Source Code

Don’t be scared away by talk of quantum mechanics, complex mathematical equations, and computer source codes. You don’t have to understand any of that to enjoy this movie (trust me, I know). Source Code is a bit like Groundhog Day meets Speed meets Inception meets 24. It’s a sci-fi thriller that takes place primarily on a commuter train that is – literally- about to explode.

Jake Gyllenhaal stars as Colter Stevens, an Army Captain who wakes up (in another man’s body) on the ill-fated train, just minutes before a bomb goes off. His mission is to find the passenger who planted the bomb and prevent a second, deadlier terrorist attack on the city of Chicago. Stevens has eight minutes to accomplish his mission. But as they say – if at first you don’t succeed…

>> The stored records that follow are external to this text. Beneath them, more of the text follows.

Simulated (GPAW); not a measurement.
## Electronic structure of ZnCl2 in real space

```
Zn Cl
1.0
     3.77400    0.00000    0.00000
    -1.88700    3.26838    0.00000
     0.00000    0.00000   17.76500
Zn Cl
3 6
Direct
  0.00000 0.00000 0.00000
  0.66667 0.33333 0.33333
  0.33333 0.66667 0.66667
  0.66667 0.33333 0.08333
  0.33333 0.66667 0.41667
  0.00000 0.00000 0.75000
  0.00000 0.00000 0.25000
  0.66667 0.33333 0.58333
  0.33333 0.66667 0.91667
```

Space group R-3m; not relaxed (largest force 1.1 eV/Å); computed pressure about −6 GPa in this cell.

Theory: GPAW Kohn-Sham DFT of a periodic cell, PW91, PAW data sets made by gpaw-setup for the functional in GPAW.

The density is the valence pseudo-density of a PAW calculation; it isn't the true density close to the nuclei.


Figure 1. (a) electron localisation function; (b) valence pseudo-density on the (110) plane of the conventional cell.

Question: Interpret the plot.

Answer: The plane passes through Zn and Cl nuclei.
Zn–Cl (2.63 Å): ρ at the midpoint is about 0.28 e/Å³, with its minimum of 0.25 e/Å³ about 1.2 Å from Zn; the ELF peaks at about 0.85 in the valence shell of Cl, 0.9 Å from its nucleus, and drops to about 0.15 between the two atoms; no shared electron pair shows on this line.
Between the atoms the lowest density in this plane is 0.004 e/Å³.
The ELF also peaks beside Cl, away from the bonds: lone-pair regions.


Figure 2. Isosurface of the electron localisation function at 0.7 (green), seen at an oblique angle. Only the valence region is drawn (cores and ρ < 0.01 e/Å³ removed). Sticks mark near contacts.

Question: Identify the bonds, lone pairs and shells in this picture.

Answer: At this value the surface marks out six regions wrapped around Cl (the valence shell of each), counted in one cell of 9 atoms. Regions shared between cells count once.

Turns out, those eight minutes represent a window into a parallel universe of sorts that can be revisited over and over and over again – but not without consequences. Each “re-entry” takes a physical and emotional toll on Stevens, who isn’t quite sure how and why he ended up on this mission to begin with. The mission is directed from afar by a mysterious duo (Vera Farmiga, Jeffrey Wright) holed up in some super-secret government lab.  They only give Stevens the basic information they think he needs to know to get the job done. The movie is a sci-fi and psychological thriller – as well as a romance – as sparks fly between Stevens and his attractive seat-mate on the train (Michelle Monaghan). Hey, a lot can happen in eight minutes.

The less you know about this movie going in, the better. I’m sure computer geeks will examine it on a whole other level, but for me, it’s about suspending all logic and appreciating it for its grounding in humanity and subtle humor. It’s an action movie with heart.

I’m still processing the ending. The more I think about it, the more intriguing/acceptable it becomes. Let me know if you agree – or not.